Skip to main content

Text Sentiment

Sentiment analysis is the process of systematically identifying and quantifying the sentiment expressed in a text.

Lexicon-based / dictionary-based approach

A common method is the lexicon-based approach, where each word is assigned a sentiment score, and the overall sentiment of a sentence is calculated as a weighted average of the words within it. Here, we adopt the approach used by sentimentr (Rinker, 2017), which utilizes a lexicon of polarized words (Hu & Liu, 2004; Jockers, 2017) and adjusts these scores with valence shifters.

The lexicon-based sentiment analysis begins with tokenization, where each paragraph ($p_i$) is broken down into individual sentences ($s_{1}, s_{2}, \cdots,s_{n}$), and each sentence ($s_{j}$) is further decomposed into a sequence of words (${w_{1}, w_{2}, \cdots,w_{m}}$). Thus, each word can be represented as $w_{i, j, k}$. For instance, $w_{2,3,1}$ refers to the first word in the third sentence of the second paragraph.

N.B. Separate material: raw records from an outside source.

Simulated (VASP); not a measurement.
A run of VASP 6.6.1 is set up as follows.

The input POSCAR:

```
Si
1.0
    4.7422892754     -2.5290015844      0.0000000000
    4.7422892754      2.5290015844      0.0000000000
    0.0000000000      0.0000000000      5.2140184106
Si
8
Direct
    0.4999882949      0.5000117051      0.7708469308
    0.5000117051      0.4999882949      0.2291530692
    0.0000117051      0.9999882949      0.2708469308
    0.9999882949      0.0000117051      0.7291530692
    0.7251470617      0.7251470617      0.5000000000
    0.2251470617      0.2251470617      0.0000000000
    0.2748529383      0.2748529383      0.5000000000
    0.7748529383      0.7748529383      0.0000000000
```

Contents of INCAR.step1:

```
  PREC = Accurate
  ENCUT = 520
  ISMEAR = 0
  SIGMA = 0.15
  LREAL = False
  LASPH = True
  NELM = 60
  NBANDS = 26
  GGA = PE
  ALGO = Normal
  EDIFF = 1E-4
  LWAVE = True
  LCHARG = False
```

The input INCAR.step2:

Next, the words $w_{i, j, k}$ in each sentence are compared against a dictionary of polarized words. Positive words $(w_{i, j, k}^+)$ and negative words $(w_{i, j, k}^-)$ are assigned scores of +1 and -1, respectively. The context surrounding each polarized word is then analyzed, identifying neutral words $(w_{i, j, k}^0)$, negative modifiers $(w_{i, j, k}^n)$, amplifiers $(w_{i, j, k}^a)$, and de-amplifiers $(w_{i, j, k}^d)$. The sentiment score of each word is first weighted by its own score, and then further adjusted based on the function and quantity of valence shifters within its context. The sentiment score of the text is the average sentiment score of all words in the text.

AI-based sentiment analysis

The Korn Ferry Institute's AITMI team made sentiment.ai for researchers and tinkerers who want a straight-forward way to use powerful, open source deep learning models to improve their sentiment analyses. Wiseman et al. (2022) packed the method in an R package sentiment.ai that can produce the sentiment of text and it outperforms many other methods. 

The method is based on the Universal Sentence Embedding that embeds a text into a 512 by 1 vector. Then, it build a model between the embedded vector and the labels between the text for prediction. 

Online app

We have developed online apps for both dictionary-based and AI-based sentiment analysis. We created a video to show how to use the AI-based methods to get the sentiment of a text variables. The obtained sentiment score is saved as a new variable in the data set that can be used in further data analysis.